I'm sure this can be modelled mathematically, but I'm not convinced this would help.

And you know what? It was like a revelation to me. It is incredibly helpful. And, by the way, it make me laughing inside each time I query MySQL (because MySQL is sadly /not/ a correct implementation, while PostgreSQL is). The "dots connecting" between set theory and SQL made also much clearer to me the NULL "mess" and why it has to be like that.

So, on this part I'd push the same way as the author, and would go as far as saying that doing correctly a "button X pushed -> notify API Y + persist the action to Z" simple glue code thing /is/ requiring a mental activity that (probably) uses the same parts of your brain as any mathematics and the use them the same way.

However I don't get why the author seem to be ranting against Test Driven Development. In my experience it is unrelated to how you model you data and interactions, except TDD will do exactly as the author is advocating: it will force you to write stateless atomic functions, to make them testable.
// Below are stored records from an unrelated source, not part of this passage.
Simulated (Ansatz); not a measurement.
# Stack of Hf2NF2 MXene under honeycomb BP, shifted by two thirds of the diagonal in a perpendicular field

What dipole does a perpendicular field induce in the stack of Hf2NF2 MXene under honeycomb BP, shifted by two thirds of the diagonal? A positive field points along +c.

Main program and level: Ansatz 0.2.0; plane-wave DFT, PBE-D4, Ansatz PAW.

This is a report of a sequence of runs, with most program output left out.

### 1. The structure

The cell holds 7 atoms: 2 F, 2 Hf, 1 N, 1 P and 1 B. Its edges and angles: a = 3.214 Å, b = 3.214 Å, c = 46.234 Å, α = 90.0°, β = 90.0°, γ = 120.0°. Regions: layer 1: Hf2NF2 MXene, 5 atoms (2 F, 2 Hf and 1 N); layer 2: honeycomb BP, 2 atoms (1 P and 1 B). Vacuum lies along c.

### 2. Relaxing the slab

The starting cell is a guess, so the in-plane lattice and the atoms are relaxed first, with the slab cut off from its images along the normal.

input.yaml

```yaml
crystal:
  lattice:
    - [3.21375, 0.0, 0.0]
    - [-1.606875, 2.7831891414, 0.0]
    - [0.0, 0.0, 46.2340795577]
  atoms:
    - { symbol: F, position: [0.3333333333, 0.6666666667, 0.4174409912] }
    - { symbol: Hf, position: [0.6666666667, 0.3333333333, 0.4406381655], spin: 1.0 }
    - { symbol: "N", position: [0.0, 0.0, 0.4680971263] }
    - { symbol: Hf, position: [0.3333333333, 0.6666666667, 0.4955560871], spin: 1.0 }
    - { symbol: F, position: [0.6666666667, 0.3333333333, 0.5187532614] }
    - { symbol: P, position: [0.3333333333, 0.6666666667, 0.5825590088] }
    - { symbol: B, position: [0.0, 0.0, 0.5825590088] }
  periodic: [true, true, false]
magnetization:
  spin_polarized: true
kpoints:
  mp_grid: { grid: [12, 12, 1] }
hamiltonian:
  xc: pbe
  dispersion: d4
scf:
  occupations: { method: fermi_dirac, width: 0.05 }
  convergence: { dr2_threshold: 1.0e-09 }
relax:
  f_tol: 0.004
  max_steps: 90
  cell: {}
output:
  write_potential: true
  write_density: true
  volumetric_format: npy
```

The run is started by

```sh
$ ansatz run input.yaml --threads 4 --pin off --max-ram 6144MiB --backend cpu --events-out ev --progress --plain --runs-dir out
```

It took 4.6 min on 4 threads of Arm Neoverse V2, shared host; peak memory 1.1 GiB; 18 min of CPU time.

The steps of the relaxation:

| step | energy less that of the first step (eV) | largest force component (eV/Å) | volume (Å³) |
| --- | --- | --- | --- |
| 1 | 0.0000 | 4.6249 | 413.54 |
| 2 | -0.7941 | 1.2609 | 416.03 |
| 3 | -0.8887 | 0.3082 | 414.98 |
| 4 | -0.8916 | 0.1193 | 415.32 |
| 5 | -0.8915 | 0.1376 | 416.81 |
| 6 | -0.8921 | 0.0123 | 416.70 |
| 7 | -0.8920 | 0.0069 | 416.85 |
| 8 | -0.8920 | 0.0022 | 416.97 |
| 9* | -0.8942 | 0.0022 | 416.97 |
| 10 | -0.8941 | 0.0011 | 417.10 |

NB: From all I have read about mathematics on HN, it seems to me possible that we are not talking about the same thing. Maybe you and many other refer to some "sin a + sin b = cos sin ..." memorization exercise, and some multiple choice questions one have to check as fast as possible in order to get some good enough ranking.

I am talking about a teacher spending around 20 hours a week during several years in front of young people, telling them step by step how the world can be described, analyzed, understood with their brain. It started with: first predicate, there is something, at least one thing. Let's take this thing in your hand, and nothing else: you have a set. In your other hand let's take nothing: you hold now another set, the empty one. Then you have two different things. And on this the teacher built the set theory. (I was educated in France, when math were still on their pedestal).

Of SQL maybe, but of Relational Algrebra/Set Theory, neither PostgreSQL is.

Why would a mathematically modeled system of key-value observing would not help? For one, it would enable one to prove and examine all kinds of assumptions about the model working correctly.

I'm willing to bet those can be fixed with math. By formalizing the requirement, you're bound to spot any inconsistency, and probably even some other kinds of errors. Same with systems design. "Small is better" and "low coupling is better" for instance, can be formalised and measured.

By the way, you can't escape the fact that ultimately, the final program is supposed to be a formalization of the requirements. Inevitably, the messy ideas in the brain of the customer are bound to be reduced to math. Better use simple math as early as possible, so you can easily check them against the requirements. (Of course it won't happen because most people either won't be able to see the math behind the requirements, or won't bother).

I concede that requirement themselves can't be completely reduced to math. But most of them can. Also, the system itself (excluding human operators) can definitely be reduced to pure math.

What I was proposing was to check the pure math specification against the mostly math requirements. If such math are simple enough, it should be easy enough to make sure the specs match the needs.

Agree, bur if you don't know how that relatest to math, then you will not discover how math fixes "poor system design" and, as a side effect "incorrect requirements"

You can spend all your life building the perfect implementation of a crappy system, but that won't rescue it. Good CS fundamentals (even provably correct algorithms and implementations) has its place in the software craft but that place is a fairly small niche, not the top of the heap.

Math is not just arithmetic or geometry. Is also a way of thinking and a way to sort and structure your analysis. Which helps you to know how to use psychology to ask the right questions, which leads to understand what needs to be done better than the customer.